Monday, 6 March 2017

Campaign to >>> Bring back bottle deposits to stop plastic pollution in our oceans > CPRE campaign to beat the bottle

Campaigns to do something about polluting plastics are mounting:
Futures Forum: Campaign to >>> Bring back bottle deposits to stop plastic pollution in our oceans > gathering pace

A couple of weeks ago, Coca Cola changed its global position on deposit return systems, with an announcement that the company will support a deposit return system in Scotland:
Nik Stanbridge / Flickr

By Sam Harding, CPRE Litter Programme Director

If you're that way inclined, there are many places you can see the results of our bad habits with used drinks containers, largely because people aren’t selective about where they throw them. The pavement, the gutter on your street, hedgerows along country lanes, roadside verges and your local waterways are all, sadly, good places to spot these garish vessels.

So, with more than 24 billion drinks containers being sold in the UK every year, why don’t we do everything we can to capture these errant bottles and cans and magically turn them into new bottles and cans?
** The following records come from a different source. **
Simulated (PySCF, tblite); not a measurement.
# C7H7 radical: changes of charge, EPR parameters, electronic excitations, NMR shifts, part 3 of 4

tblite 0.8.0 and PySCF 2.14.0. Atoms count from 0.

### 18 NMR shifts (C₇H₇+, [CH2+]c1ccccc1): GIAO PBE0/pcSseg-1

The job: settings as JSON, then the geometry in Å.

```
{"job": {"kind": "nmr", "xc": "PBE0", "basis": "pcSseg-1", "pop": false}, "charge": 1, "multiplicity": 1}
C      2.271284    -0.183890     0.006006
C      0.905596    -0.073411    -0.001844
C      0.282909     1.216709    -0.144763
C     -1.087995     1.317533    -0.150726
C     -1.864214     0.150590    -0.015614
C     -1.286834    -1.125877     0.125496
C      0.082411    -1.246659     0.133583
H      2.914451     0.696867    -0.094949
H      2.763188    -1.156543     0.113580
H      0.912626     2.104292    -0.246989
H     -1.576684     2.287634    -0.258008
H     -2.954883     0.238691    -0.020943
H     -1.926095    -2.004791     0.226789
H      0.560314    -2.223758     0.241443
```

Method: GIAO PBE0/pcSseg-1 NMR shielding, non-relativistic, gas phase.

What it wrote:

Deposit return systems - what are they?

Many countries and provinces around the world have found the best way to capture drinks containers is by having a deposit return system (DRS). The scheme is simple: when you buy a drink, you pay a small deposit (10-20p) and then, when you take the container back, you get your deposit back. Readers with longer memories might even recall the idea used for glass bottles back in the day. Thanks to the monetary incentive, such schemes wield an unrivalled return rate of between 70-98.5% with an associated reduction in other container litter of up to 80%. We currently recycle less than 50% in the UK. But we’ve already seen what a relatively small economic incentive can do here in England – the 5p charge on plastic bags led to an 85% drop in its first six months alone!

The success of deposit return systems in boosting recycling and reducing litter overseas have not gone unnoticed and we’ve seen much high profile support. Just last month Sky PLC launched its #OceanRescue campaign, with one of the core recommendations being a series of UK-wide deposit return systems for plastic bottles – endorsed by celebrities such as Prince Charles and Richard Branson.

We have ourselves looked into the matter in depth over the years, with our research – both into the costs and benefits and into how many jobs would be created - coming out highly in favour of DRS and showing exactly how a UK system could be introduced – most importantly, at zero cost to you.

A major opponent

Seems a simple solution, right? In theory – yes. However, there is a big opponent of the scheme – the beverage industry. Brand owners, their bottlers and distributors and their trade associations spend millions of pounds globally trying to prevent further deposit schemes being introduced and attempting to get rid of the schemes that already exist. Coca Cola for example, which claims to be in favour of reducing its carbon footprint, was called out recently after a leaked internal document revealed they plan to ‘fight back’ against new DRS schemes.

Shortly afterwards, Coca-Cola announced that it thought a deposit system in Scotland could work well. This is obviously excellent news. It is also unprecedented in terms of it openly supporting a deposit scheme as, despite it being part of many systems around the world that work very well, it always says they don’t work.

Which begs the question - why is the beverage industry against it?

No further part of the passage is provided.